Justin Hutson has a story. So, too, does Mark Hutson. Also, Otis Jennings.
That’s the Fresno State Bulldogs’ new basketball coach, who makes his debut Tuesday night; his father, a Valley high school legend who banked more than 500 coaching victories on his way into the Kern County Sports Hall of Fame; and one of the best players to ever come out of Bakersfield High, where a good chunk of that Hutson family resume was written.
It’s the same story, three ways.
It’s East High and Bakersfield, a big game in town, and things are not going well in the first half for Hutson, Hutson or Jennings.
Sign Up and Save
Get six months of free digital access to The Fresno Bee
They’re down at the break.
Before entering the locker room, Mark Hutson pauses to take a deep breath. “I’m a little upset, so I back off a little bit,” he recalls.

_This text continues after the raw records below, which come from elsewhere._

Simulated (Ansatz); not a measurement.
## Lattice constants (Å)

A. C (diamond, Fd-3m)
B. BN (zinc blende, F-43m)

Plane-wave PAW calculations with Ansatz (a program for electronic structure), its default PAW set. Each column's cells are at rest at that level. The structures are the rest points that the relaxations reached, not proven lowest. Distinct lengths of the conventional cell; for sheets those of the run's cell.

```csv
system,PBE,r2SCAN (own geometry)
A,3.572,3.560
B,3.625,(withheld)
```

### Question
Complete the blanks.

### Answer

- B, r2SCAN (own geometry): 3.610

When he opens the door to the locker room, the Drillers players already were in there and so, too, was Justin, who was just 7 or 8 years old at the time, but sat on the bench during his father’s games and watched intently every detail of play.
“Justin, he was very comfortable with us,” says Jennings, a 6-foot-9 center who went on to play college basketball at Washington State. “He was always around. When we went on road trips he was with us, so he didn’t have any problem voicing his opinions.”
Perhaps, a little too comfortable.
“We were all in the locker room and people were upset,” Jennings says. “We should be up, and Justin just started yelling, ‘Otis, the dunk is there, just turn around and dunk the ball, just turn around, come on, turn around … the dunk is there.’
“His dad came in just then and said, ‘OK, Justin, you have a seat. I’ve got this …’ “
The young Hutson wasn’t quite done.
“He says, ‘Dad, tell him to dunk it,’ “ Mark Hutson says, chuckling. “I told him, ‘Justin, I’ll get to it …’
“It kind of relaxed the team because everybody in the room started cracking up, everybody except Otis. But we went back out and won the game.”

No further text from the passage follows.